Tuesday, October 1, 2024
Business

Tesla's place in the ‘Magnificent Seven’ at risk

Currently, it’s hanging on by a thread in 10th place on the U.S. list after Monday’s sell-off, while its six other exalted peers like Microsoft, Nvidia and Meta have been hitting all-time highs

Tesla recently admitted core car sales would increase at an unquantified but “notably lower” pace than last year, despite the launch of the new Cybertruck.

That means Tesla investors will likely have to wait until the latter half of 2025, when the new $25,000 entry model is slated to arrive, for the high growth rates of the past to return.

CNBC’s Jim Cramer belowed after earnings day: “Tesla is out of the Magnificent Seven—done, stick a fork in it. You can’t stay magnificent with a ‘notably lower’ growth rate!” 

Even Tesla bulls like analyst Alex Potter of Piper Sandler admitted afterward there was little rush to own the stock. 

Does Tesla need a change of board?

Ross Gerber, CEO of wealth management firm Gerber Kawaski, blamed the problems on last week’s shock ruling over Elon Musk’s record-breaking $56 billion pay package from 2018.

Delaware court voided shareholder approval for his compensation after detailed testimony by the board revealed a failure by Tesla to disclose directors were, almost to the person, in the pocket of Musk.

“They really need to get rid of three or four board members and replace them with truly independent board members that have no financial ties to Elon,” Gerber told CNBC’s Last Call on Monday.

“The problem with that is Elon isn’t going to want to deal with those people, and I learned this when I ran for the board a year ago.”

According to Gerber, the 200-page judgment that directors were not independent meant any material decision taken by Tesla could potentially be contested in court. 

“It’s going to be very hard for the company to move forward with the current board, and this is I think one of the reasons the stock is selling off,” the wealth manager explained.

Storybook rally melts away amid softening fundamentals

Tesla joined the Magnificent Seven after mounting a storybook rally in 2023 that doubled the price of its shares.

Even as Musk needed to resort to repeated deep price cuts (predicted here by Fortune) to mitigate his budding demand problem, it appeared as if the tech mogul prevailed over rivals. 

In May, the collective global auto industry almost in lock step declared plans to adopt Tesla’s proprietary charging standard.

When the Tesla CEO later revealed he was in talks to license Full Self-Driving technology to his first customer, hopes soared among investors that the industry would have little choice but to fall in line once again behind Musk. 
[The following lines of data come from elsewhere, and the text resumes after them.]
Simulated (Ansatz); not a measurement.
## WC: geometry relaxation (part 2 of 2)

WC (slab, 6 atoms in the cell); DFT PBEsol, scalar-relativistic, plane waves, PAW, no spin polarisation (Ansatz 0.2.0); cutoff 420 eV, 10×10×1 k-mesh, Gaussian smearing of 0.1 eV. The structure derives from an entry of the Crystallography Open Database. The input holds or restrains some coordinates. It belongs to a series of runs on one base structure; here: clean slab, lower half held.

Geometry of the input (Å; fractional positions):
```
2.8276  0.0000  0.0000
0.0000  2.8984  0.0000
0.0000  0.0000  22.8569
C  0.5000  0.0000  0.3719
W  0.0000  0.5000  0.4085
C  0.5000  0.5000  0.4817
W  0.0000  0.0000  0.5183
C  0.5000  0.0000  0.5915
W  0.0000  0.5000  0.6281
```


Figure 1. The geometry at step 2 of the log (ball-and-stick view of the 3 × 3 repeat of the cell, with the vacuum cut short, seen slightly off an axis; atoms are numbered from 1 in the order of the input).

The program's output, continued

But 2024 has proven to be a very different year altogether.

Last year’s optimism has vanished amid a litany of bad headlines, the governance issue only being the latest. 

First Tesla was overtaken by China’s BYD in sales volume in the fourth quarter, then it reported annual operating profit tumbled by over a third—and those FSD talks?

They’ve gone nowhere, as Musk conceded carmakers don’t believe his self-driving software actually works.